HBI to Acquire Mattapan Landmark

HBI to Acquire Mattapan Landmark

Fowler Clark Farm to be Repositioned for Housing and Urban Farming

HBI has arrived at an agreement with the estate of the late Ida Gertrude Epstein to acquire the 1786 Fowler Clark Farm, a designated Boston landmark in Mattapan. HBI plans to undertake the restoration of the 18th century farmhouse and 1860s carriage barn for residential and urban agricultural use. 
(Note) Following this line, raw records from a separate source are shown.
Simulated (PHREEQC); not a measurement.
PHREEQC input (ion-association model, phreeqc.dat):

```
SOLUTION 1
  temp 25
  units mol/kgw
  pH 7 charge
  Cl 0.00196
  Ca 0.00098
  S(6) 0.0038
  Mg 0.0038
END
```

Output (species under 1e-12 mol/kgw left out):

Located at the corner of Norfolk and Hosmer Streets, the Fowler-Clark farm dates to the period in which Mattapan was a village of the independent town of Dorchester.  The 30,000 square foot property is a rare surviving rural landscape amidst the densely built multi-family homes that came to dominate 20th century Mattapan. The house was built in 1786 on a 35-acre farm for Samuel Fowler whose descendents sold the property to Mary B. Clark in 1837 as a 12-acre parcel.  The Clark family held the property for more than 100 years and by 1895, when Dorchester had become part of Boston and electric streetcar lines, followed the lead of many Dorchester landowners and subdivided the roughly twelve acre estate into sixty-one house lots. The remaining property?under one acre ? was sold to Jorge and Ida Epstein in 1941. Mrs. Epstein lived in the house until 2009.

Collectively, the house, carriage barn, and half acre of undeveloped land remain among the earliest, intact, vernacular examples of agrarian properties identified in Boston and other urban centers across the Commonwealth.